Features - This section speaks to each of our specific product features, and the benefits they offer. Because there were so many, we decided to design a collapsible menu that users can expand to see relevant content. Inside the dropdown, users can read more about each feature, while fun lifestyle photos reinforce our brand.
Healthy Screen Time / Originals - This first part of this section speaks to Epic’s excellent reputation with teachers. It reassures parents that Epic is good for kids. The second part gives specific attention to our only “unique” value proposition - our Originals books. The graphics chosen speak to the fact that Epic is a digital library that’s available on any device.
Plans section - We kept it simple here. We used 2 plan cards for simplicity, since the design is stacked. We pulled the existing card design, to keep everything consistent. A fun “swoosh” adds some branding.
Social Proof - We wanted to add some additional social proof after the plans, to reinforce that signing up is a great idea. We used a mix of parent and educator quotes. To emphasize positive emotional messaging, we used callouts on certain words in each quote.
Additional ways to connect - This 2 part section includes our email capture form, as well as a link to the Epic blog.
The Completed Redesign
The new design made use of Epic’s whimsical style of kid-focused doodles, illustrations and fun photography. Painterly shapes and textures, illustrated photo composites and childlike drawings are all part of the brand identity.
One of my direct contributions was to drive the mobile layout, as I had the most experience designing for mobile interfaces. Part of this was solving the “Why you’ll love Epic” section. For desktop and tablet sizes, this section featured an organic layout with fun animated illustrations accompanied by text. This layout took up a lot of space. A design that stacked the illustrations and text would take up even more space and be harder to read. As per the creative brief, the research pointed to reducing scrolling time for users.
To solve this, I created a “dropdown” layout that saved a lot of space. Each color band displayed the main talking point, and users could tap the arrow to display more info and an image. We discussed a future update of the interaction in which the first dropdown automatically opened so the user understood the functionality without having to guess.
Dropdown Prototype
I created a prototype to share how the interaction would work in stakeholder meetings. It was also my role to hand off the Figma files to the development team after approval. This prototype was very useful to show the dev how the interaction worked. You can view the click-through video below, or click through it yourself here.
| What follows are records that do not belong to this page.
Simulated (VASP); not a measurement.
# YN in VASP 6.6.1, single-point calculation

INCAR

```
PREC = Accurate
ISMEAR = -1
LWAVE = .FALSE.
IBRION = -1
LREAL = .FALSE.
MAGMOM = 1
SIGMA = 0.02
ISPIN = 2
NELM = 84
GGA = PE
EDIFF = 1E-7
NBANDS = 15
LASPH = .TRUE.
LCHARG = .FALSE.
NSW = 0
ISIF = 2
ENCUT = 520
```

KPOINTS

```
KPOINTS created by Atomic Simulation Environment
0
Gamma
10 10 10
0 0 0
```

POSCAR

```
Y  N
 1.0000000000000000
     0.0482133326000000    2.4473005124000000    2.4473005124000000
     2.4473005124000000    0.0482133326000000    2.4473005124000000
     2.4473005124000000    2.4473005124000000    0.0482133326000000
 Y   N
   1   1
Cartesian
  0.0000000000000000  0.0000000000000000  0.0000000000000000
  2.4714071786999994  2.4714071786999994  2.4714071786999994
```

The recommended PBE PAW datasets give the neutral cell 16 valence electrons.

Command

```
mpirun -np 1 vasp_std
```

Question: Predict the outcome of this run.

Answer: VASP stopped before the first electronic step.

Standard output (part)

One of the takeaways that came from this project was a need to revisit and overhaul the buttons in our design system. The marketing team had been using different colors and sizes of buttons than the product team. In an effort to streamline the digital experience, I worked with a product designer to catalog all of the buttons styles that had been used across product and marketing, decide which ones we would use going forward, and update the system.
Parent’s Page Design
Our team was tasked with creating a new page for our website based on research with a cohort of parents. Some parents were ready to subscribe to Epic based on our homepage. However, there was a significant percentage that wanted more in-depth and specific information about our product offering.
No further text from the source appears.